Law

Zambia: Human Rights Watch urges government to better protect rural people against forced evictions

Friday, 27 October 2017 15:00 Last modified on: 27 October 2017 15:02

(Ecofin Agency) - “The Zambian government is failing to protect the rights of rural residents displaced by large commercial farms in Serenje district,” Human Rights Watch said in a report released on October 25, 2017. The report is entitled “Forced to Leave: Commercial Farming and Displacement in Zambia”.

“Some commercial farmers have acquired thousands of hectares of land while ignoring legal provisions meant to protect the environment and ensure local communities are compensated if their land is taken. Some commercial farms have forcibly evicted residents whose families have farmed the land for generations,” the document reads.

This is regardless of the fact that Zambian law regulates agricultural and agribusiness sectors. “Commercial farms need to consult affected communities, provide appropriate compensation, adhere to resettlement standards, assess environmental impacts, and comply with relevant laws. Traditional leaders must also consult affected communities before agreeing to land transfers.”

A law that, apparently, agro-food firms establishing more and more in the country, and especially in the Serenje district whose lands are said to be very fertile, tend to take for granted. A development that actually hides a real humanitarian tragedy. "Families that have lived and farmed for generations on land now allocated to commercial farms are being displaced without due process or compensation. Families have been left hungry and homeless," denounced Juliana Nnoko-Mewanu, researcher on women and land at Human Rights Watch and author of the report. 

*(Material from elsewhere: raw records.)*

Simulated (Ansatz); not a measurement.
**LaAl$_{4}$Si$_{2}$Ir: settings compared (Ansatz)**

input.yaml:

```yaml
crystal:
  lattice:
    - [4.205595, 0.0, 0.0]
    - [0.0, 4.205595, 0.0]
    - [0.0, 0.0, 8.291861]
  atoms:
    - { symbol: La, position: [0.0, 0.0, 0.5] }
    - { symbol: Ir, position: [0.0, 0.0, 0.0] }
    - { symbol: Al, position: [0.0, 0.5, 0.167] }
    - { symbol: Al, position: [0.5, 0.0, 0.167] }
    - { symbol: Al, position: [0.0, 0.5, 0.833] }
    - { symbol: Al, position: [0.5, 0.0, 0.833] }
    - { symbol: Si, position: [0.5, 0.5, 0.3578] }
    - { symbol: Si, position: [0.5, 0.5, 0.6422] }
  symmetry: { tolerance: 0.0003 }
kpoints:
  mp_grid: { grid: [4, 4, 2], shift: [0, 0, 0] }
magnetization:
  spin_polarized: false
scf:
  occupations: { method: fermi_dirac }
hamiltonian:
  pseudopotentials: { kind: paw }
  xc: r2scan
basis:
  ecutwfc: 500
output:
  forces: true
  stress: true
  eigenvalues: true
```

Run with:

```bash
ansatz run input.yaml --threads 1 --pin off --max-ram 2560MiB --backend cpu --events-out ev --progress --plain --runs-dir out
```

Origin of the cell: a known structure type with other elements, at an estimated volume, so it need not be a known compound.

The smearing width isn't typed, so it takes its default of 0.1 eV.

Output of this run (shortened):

According to the Ngo, the government is the one to blame most for the situation denounced in the report. “The government of Zambia has exercised exceedingly poor oversight and enforcement of legal requirements over commercial farms. It has failed to enforce laws and regulations that require farms to assess and mitigate the social and environmental impacts of their operations, and is not monitoring whether commercial farming ventures are complying with the law,”  the report states.  

A situation which Human Rights Watch wishes to put an end to. In this regard, it recommends in its report: "The government needs to take dramatic and rapid action to ramp up enforcement of its own laws and regulations," They need to stop forced evictions, and ensure that displaced families are able to secure a remedy for human rights abuses."